I feel like you lean into pop-punk tropes throughout the album, like on ‘The Wedding’. It’s funny how the press release calls “a clear example of the band indulging in guilty pleasures,” when it doesn’t sound like genre is something you’d feel guilty about as a band.
Yeah, exactly. I like to use the phrase “guilty pleasures” as kind of a focus point for maybe how other people see it, but that’s not to say that we find those pleasures guilty to indulge in. As a band, one thing that we’ve noticed is that there are a lot of genres that have been getting critical reappraisal in the last few years which people originally really hated, and I don’t know if that’s due to bands like 100 gecs – not poking fun, but bringing fun through genres that are inherently kind of silly, like American dubstep, pop-punk, nu metal. All those genres, there’s something almost primitive that makes you enjoy them – you could listen to constant IDM or whatever, but there’s some part of your brain that secretly wants to enjoy a Fall Out Boy song. Even through all its layers of silliness and cheese, it’s still really good songwriting, in my opinion, and that’s something we wanted to tap into.
That was definitely the intention of ‘Throw’. Since that song came out, people have said, “Oh, this is just a pop-punk song,” and I don’t think that’s really true. I think most of the song exists as how we would have written a song anyway, but the joke to me in that track is that for essentially no reason, at the two-minute mark, it backturns into a riff that is far too ridiculous for the song. Not to sound cocky – I think a lot of bands maybe would’ve took that riff and just written a whole song around that, but the joke for us was to have not just the song and that cliche, but one of our songs that could then use that moment of cliche as a moment of relief within the song. There’s a level of catharsis involved in having something really silly in an otherwise serious song, and I think that’s what we aim for. We kind of do it a lot throughout the album, like ‘Flex’, the ending to me is really cathartic. That moment of catharsis is something that’s very important in how we write, and we often draw that from that idea of guilty pleasures and cliches from other genre conventions.
Part of the reason I asked if the narrative shaped the sound of the album as well is because I feel like one of the themes here is a longing for simpler times, and a lot of us associate those genres with youth. That longing is almost mirrored in the poppiness of tracks like ‘We Look Good Together (Big Words)’, which is this flashback moment.
You’re so right, we were definitely more inspired by music that we enjoyed when we were younger, rather than trying to make a statement that’s fairly clever. Even in the narrative of the album, ‘Throw’ serves as a kind of prelude to a flashback – if that sits at the start of this play and it’s present day, then ‘We Look Good Together’ is far back in time.

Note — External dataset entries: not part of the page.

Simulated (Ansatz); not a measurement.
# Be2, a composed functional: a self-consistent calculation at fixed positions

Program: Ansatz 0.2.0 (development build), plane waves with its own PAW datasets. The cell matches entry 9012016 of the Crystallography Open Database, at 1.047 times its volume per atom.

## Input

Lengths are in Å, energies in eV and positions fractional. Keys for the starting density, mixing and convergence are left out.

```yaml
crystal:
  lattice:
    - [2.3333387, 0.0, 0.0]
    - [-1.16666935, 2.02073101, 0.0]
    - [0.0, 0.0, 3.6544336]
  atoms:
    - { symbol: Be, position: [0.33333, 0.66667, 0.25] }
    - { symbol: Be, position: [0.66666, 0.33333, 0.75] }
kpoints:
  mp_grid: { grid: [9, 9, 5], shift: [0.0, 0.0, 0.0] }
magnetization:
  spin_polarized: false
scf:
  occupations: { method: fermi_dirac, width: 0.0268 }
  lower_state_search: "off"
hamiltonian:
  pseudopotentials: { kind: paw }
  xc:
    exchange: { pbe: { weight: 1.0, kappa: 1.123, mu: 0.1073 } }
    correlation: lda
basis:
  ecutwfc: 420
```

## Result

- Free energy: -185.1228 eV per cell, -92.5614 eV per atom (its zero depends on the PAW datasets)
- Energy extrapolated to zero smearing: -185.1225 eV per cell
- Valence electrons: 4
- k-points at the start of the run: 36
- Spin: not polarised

Apart from ‘Throw’, you also experiment with the progression of a song on tracks like ‘Happy Endings’ and ‘The Hills’. Was it more of a challenge to find the space to take risks in the context of this album narrative compared to Guitar Music?
I feel like the perk of writing Guitar Music as our debut album is it doesn’t really feel like any risk is off the table. I feel like we’ve kind of wiped the slate, and now there are no real expectations for us to be boring, so every time there was some creative risk that we wanted to take, there was never a moment of thinking, “Let’s not do this.” And again, it comes back to intuition. On ‘Happy Endings’, we weren’t trying to be necessarily clever in why we did that, there was just a naturally occurring thought of, “This song needs to do this, so that is the avenue we take it down.” Same with ‘The Hills’, I don’t think I could have planned to make a song like that. It just has to happen, and it just ends up there. You could spend forever thinking, “This first part’s gonna be inspired by this and this second part is gonna be inspired by this,” and pick all these really interesting influences, but what you end up with is a weird pastiche. I think we just absorb so much music that when part of your intuition says to add a drum ‘n’ bass section, it doesn’t feel that weird anymore.
One thing that complicates the relationships in New Last Name is fame, which is a subject you’ve written about since the Grand National EP. Has your perspective or interest in it as theme changed?
I don’t know, I think the exploration of it across this album is almost completely fictional. For the play to work, obviously we have all these characters, but the premise behind that suggests that we, as real people, are some sort of famous actors playing these roles, which is influenced a lot of the direction of the record. When we did those first press shots with like the fake paparazzi, the idea was rather than being a smaller band, we were already ludicrously famous actors starring in this incredibly high-profile piece of art. I think it’s fun to pretend with stuff like that and add unnecessary layers of depth to things.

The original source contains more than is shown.